For my perspective the biggest shift isn't technology or TV always being in color or even that the bigots went from smiling politeness to objects of derision to unapologetic hypocrites. Rather, it was the absence of the constant threat of nuclear Armageddon.
When I was in kindergarten we had air raid drills -- what to do if the bombs started falling. Up until the very first Gulf War we lived with a constant awareness that any day could literally end us all, and most of us became extremely cynical because of it. Irony and punk ruled, and it wasn't until the USSR fell apart that we all collectively realized that life would actually go on without a nuclear apocalypse.
The 90s were essentially one massive party. The cold war has been won, our long wartime compromises were unnecessary, and this fancy new Internet would bring us a future where we were all rich and happy and at peace.

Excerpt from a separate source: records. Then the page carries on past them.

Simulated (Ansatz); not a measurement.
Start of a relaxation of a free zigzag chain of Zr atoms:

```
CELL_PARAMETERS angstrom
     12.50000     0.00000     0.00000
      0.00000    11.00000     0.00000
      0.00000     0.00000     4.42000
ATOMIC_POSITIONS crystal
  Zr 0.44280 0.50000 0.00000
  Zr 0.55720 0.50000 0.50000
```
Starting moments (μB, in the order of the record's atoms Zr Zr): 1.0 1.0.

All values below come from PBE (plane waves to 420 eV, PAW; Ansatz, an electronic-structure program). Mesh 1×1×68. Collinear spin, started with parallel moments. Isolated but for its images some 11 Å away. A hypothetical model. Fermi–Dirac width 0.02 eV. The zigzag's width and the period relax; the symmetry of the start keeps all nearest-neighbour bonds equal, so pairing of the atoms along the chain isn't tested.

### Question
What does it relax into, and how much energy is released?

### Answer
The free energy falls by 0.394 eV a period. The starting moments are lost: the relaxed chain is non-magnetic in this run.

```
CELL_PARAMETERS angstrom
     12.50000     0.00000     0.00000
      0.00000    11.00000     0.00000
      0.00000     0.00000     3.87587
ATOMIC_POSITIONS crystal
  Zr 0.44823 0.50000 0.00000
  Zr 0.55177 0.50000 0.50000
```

2001 is just outside of your scope, but the terrorist attacks that year were the end of the 90s just like the fall of the Soviet Union was the end of the multi-decade horror that I was born into.
There are a bunch of other weird little things we could go into, like banking by phone or going to an ATM first and then shopping with the cash, or how cigarettes were everywhere and we thought everyone was cis and straight or "weird", but that constant slow-burning fear is the thing I remember most.
It was so bad, and we were so convinced that doomsday was coming, that on the day of the 9/11 attacks I remember thinking "what took them so long."